In addition to reflecting his nomadic, transnational lifestyle, the precisely painted birds also “emphasize the biodiversity of Colombia,” he says. Ortiz places his birds in explosions of paint and intense color, conjuring the tropical environment and “extremes” Ortiz sees in Colombia’s climate, geography, economics, and culture. In Oystercatcher, black and white birds fly out from the center, hovering over a splash of beige paint and a cluster of oysters. Ortiz forges a tension between the grounding, immersive blue of the canvas and the spontaneous action.

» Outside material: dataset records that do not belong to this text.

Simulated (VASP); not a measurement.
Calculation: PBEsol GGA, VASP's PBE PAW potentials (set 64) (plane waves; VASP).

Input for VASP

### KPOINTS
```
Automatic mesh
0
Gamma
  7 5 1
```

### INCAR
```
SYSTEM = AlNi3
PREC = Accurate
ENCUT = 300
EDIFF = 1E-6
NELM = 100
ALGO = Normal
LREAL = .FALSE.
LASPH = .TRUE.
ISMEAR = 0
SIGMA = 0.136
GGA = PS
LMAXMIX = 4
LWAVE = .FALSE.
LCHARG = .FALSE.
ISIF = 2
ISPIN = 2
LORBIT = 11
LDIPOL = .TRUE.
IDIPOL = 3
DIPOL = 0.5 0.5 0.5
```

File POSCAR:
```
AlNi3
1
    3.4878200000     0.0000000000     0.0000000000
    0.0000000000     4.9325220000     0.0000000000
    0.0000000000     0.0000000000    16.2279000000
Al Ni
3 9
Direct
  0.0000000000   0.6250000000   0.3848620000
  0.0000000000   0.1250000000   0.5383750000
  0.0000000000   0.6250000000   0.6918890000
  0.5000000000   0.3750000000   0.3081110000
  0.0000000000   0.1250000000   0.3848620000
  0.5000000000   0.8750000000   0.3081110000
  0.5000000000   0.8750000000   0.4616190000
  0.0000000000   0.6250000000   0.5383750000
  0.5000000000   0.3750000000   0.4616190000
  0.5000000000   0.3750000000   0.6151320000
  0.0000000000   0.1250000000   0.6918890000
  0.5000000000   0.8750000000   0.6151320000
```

This is the artist’s first solo show on the Outer Cape and his second year spending the off season here. “It’s a way to establish my roots on the Cape,” says Ortiz, who is planning for the exhibition to be immersive, with plants, projections of his public projects, and music. Pretty soon, he will take flight, heading back to Colombia for the summer. — Abraham Storer
Photography Out in the Open
The Provincetown Commons continues its bi-annual tradition of hosting an open-call show. But this time, there’s a twist. “We had a lot of interest last year in people wanting to exhibit photography,” says Executive Director Jill Stauffer. “Since we had such a demand, we devoted one show to photography.” The show runs through May 1 at 16 Bradford St., with an opening on Saturday, April 23 from 5 to 7 p.m.
The show features 50 photographs of various sizes by different Outer Cape artists. The subjects range from landscapes to portraits to everything in between. One highlight is a ghostly photograph by Marian Roth. In this photographic negative, an ominous hooded figure stands on a nondescript street. Two bleached-out trees loom in the background.
Justin Sheps similarly plays with mood and atmosphere within the format of traditional film photography. His photograph depicts two figures walking over the Brooklyn Bridge, shrouded by what could be descending fog or the imperfections of the medium itself. —Abraham Storer
Recent Gifts From Robert Duffy at PAAM
In Charles Hawthorne’s The Boat Steerer, part of an exhibition of recent gifts from the Robert Duffy collection at the Provincetown Art Association and Museum, one can clearly make out the blue-purple veins in the old man’s left hand. The lifegiving tributaries echo the creases in the man’s oil slick coat. His right hand, red from the cold, grasps an oar. The slippery forms of just-caught fish occupy the bottom left corner of the canvas.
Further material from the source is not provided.